Happy Saint David’s Day, everybody – everybody who’s Welsh, who lives in Wales, who feels Welsh or generally Celtic! The Welsh national holiday isn’t quite as famous as St. Patrick’s Day, but it’s certainly special as well; and all the more to me this year, because it’s my first St. David’s Day as a Welsh resident. I can’t say how proud and happy I am to be living in this wonderful country now – after all those years I’ve found the home I’d always been searching for!
And it’s very easy to feel at home here – everybody’s just so nice and friendly, we’re by the seaside, the climate is mild, it’s peaceful and quiet; and yes, we’ve had a lot of sports victories lately to be proud of, too! Gerwyn Price is the new world number one darts player, Gareth Bale is back at his best at his new/old club Tottenham, and just day before yesterday the Welsh rugby team won against England in the Six Nations Cup! Not bad for a ‘small’ country with a population of just over 3 million, eh…
So, this morning my darling husband and me started decorating our lovely new flat here in Holyhead, of course. Ben, back in his hometown, is leading the Celtic parade, and we put up our pennants on the wall and our little Welsh flags on the teatime muffins.
Meanwhile, outside the daffodils – the national flower of Wales – are already blooming beautifully; and in the kitchen we’ve got leeks and potatoes for our St. David’s Day dinner, the local speciality called Anglesey eggs.
You can look up the recipe here if you’re interested:
Since I posted this recipe last year back in London, though, I’ve learned how to do my own mashed potatoes, too, instead of using mash powder; it’s very easy, really: peel and slice 5-6 medium potatoes, cook them in salted water for 30-40 minutes, then blend them in the food processor. Heat 30g butter and 60ml cream up in a pot, then add it to the potatoes together with 1-2tsp milk, salt and pepper and blend again – ready! And much creamier than mash made from a powder…
And last but not least for some music: the obvious choice for today is of course the national anthem, that glorious hymn to the ancient country, people and language. Here’s a beautiful version, lyrics in both Welsh and English included:
Then there are the old Welsh folk songs, poetical in the tradition of the ancient bards; one of the most famous ones is ‘Calon Lan’ (‘Pure Heart’), most beautifully sung here by Katherine Jenkins.

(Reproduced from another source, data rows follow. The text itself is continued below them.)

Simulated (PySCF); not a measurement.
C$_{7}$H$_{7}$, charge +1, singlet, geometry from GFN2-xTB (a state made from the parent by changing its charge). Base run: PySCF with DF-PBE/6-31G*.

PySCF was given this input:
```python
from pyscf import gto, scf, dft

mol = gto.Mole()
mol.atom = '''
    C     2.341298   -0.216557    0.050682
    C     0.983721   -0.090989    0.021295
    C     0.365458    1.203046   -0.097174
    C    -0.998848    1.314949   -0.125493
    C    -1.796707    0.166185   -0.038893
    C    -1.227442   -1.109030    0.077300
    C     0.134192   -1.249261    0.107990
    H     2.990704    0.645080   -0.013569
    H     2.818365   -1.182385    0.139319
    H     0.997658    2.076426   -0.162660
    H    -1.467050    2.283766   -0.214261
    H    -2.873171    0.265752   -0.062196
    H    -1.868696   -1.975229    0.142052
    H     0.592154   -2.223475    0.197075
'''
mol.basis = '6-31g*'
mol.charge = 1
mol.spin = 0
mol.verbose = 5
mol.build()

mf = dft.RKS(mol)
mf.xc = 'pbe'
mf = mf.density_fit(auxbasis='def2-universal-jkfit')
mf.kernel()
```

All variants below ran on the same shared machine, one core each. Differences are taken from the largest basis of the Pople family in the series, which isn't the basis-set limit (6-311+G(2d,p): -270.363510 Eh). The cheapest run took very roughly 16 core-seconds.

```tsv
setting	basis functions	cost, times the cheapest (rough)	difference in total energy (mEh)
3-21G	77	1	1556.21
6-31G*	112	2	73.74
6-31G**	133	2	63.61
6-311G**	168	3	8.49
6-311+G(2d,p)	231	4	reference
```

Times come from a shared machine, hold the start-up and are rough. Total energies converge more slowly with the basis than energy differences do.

But, of course, there are lots of funny songs as well – songs to sing along, about rugby and parties and… singing! And no one is better at that than Max Boyce, the great Welsh singer and comedian and national treasure:
So have a great St. David’s Day, dear friends, wherever you are – to paraphrase the slogan about being Irish on St. Patrick’s Day: Everybody’s Welsh on Saint David’s Day!